Here is some prototype-code to show you how, that your problem is quite hard (regarding formulation and performance; the former is visible in the code).
The implementation uses cvxpy for modelling (convex-programming only) and is based on the mixed-integer approach.
Code
import numpy as np
from cvxpy import *
"""
x0 == 0 -> f(x) = 0
x0 == 1 -> f(x) = 1
...
x1 == 0 -> f(x) = 1
x1 == 1 -> f(x) = 4
...
"""
rate_table = np.array([[0, 1, 3, 5], [1, 4, 5, 6], [1.3, 1.7, 2.25, 3.0]])
bounds_x = (0, 3) # inclusive; bounds are needed for linearization!
# Vars
# ----
n_vars = len(rate_table)
n_values_per_var = [len(x) for x in rate_table]
I = Bool(n_vars, n_values_per_var[0]) # simplified assumption: rate-table sizes equal
X = Int(n_vars)
X_ = Variable(n_vars, n_values_per_var[0]) # X_ = mul_elemwise(I*X) broadcasted
# Constraints
# -----------
constraints = []
# X is bounded
constraints.append(X >= bounds_x[0])
constraints.append(X <= bounds_x[1])
# only one value in rate-table active (often formulated with SOS-type-1 constraints)
for i in range(n_vars):
constraints.append(sum_entries(I[i, :]) <= 1)
# linearization of product of BIN * INT (INT needs to be bounded!)
# based on Erwin's answer here:
# https://www.or-exchange.org/questions/10775/how-to-linearize-product-of-binary-integer-and-integer-variables
for i in range(n_values_per_var[0]):
constraints.append(bounds_x[0] * I[:, i] <= X_[:, i])
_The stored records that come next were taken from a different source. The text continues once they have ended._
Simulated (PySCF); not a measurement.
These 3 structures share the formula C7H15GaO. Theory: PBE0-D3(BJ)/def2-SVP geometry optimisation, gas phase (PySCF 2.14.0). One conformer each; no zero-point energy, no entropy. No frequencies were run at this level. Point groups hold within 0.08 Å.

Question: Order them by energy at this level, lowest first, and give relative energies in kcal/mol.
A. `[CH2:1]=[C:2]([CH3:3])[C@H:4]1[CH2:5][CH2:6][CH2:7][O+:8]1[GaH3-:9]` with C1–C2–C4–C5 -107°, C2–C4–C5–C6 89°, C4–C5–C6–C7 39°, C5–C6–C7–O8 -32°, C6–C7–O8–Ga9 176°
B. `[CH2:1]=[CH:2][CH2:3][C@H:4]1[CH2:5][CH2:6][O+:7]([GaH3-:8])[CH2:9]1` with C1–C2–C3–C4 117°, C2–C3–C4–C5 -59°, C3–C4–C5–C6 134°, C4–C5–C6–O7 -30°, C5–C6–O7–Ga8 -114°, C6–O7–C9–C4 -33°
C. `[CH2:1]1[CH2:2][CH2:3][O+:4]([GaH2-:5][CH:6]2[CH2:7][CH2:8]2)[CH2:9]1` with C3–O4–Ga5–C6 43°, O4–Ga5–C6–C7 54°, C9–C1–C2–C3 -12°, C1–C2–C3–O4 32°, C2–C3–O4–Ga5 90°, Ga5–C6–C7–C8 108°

constraints.append(X_[:, i] <= bounds_x[1] * I[:, i])
constraints.append(X - bounds_x[1]*(1-I[:, i]) <= X_[:, i])
constraints.append(X_[:, i] <= X - bounds_x[0]*(1-I[:, i]))
# Fix chosings -> if table-entry x used -> integer needs to be x
# assumptions:
# - table defined for each int
help_vec = np.arange(n_values_per_var[0])
constraints.append(I * help_vec == X)
# ONLY FOR DEBUGGING -> make simple max each X solution infeasible
constraints.append(sum_entries(mul_elemwise([1, 3, 2], square(X))) <= 15)
# Objective
# ---------
objective = Maximize(sum_entries(mul_elemwise(rate_table, X_)))
# Problem & Solve
# ---------------
problem = Problem(objective, constraints)
problem.solve() # choose other solver if needed, e.g. commercial ones like Gurobi, Cplex
print('Max-objective: ', problem.value)
print('X:\n' + str(X.value))
Output
('Max-objective: ', 20.70000000000001)
X:
[[ 3.]
[ 1.]
[ 1.]]
Idea
- Transform the objective
max: x0*f(x0) + x1*f(x1) + ...
- into:
x0*f(x0==0) + x0*f(x0==1) + ... + x1*f(x1==0) + x1*f(x1==1)+ ...
- Introduce binary-variables to formulate:
f(x0==0) as I[0,0]*table[0,0]f(x1==2) as I[1,2]*table[0,2]
- Add constraints to limit the above
I to have one nonzero entry only for each variable x_i (only one of the expanded objective-components will be active)
- Linearize the product
x0*f(x0==0) == x0*I[0,0]*table(0,0) (integer * binary * constant)
- Fix the table-lookup: using table-entry with index x (of x0) should result in
x0 == x
- assuming, that there are no gaps in the table, this can be done formulated as
I * help_vec == X) where help_vec == vector(lower_bound, ..., upper_bound)
cvxpy is automatically (by construction) proving, that our formulation is convex, which is needed for most solvers (and in general not easy to recognize).
Just for fun: bigger-problem and commercial-solver
Input generated by:
def gen_random_growing_table(size):
return np.cumsum(np.random.randint(1, 10, size))
SIZE = 100
VARS = 100
rate_table = np.array([gen_random_growing_table(SIZE) for v in range(VARS)])
bounds_x = (0, SIZE-1) # inclusive; bounds are needed for linearization!
...
...
constraints.append(sum_entries(square(X)) <= 150)
Output:
Explored 19484 nodes (182729 simplex iterations) in 129.83 seconds
Thread count was 4 (of 4 available processors)
Optimal solution found (tolerance 1.00e-04)
Warning: max constraint violation (1.5231e-05) exceeds tolerance
Best objective -1.594000000000e+03, best bound -1.594000000000e+03, gap 0.0%
('Max-objective: ', 1594.0000000000005)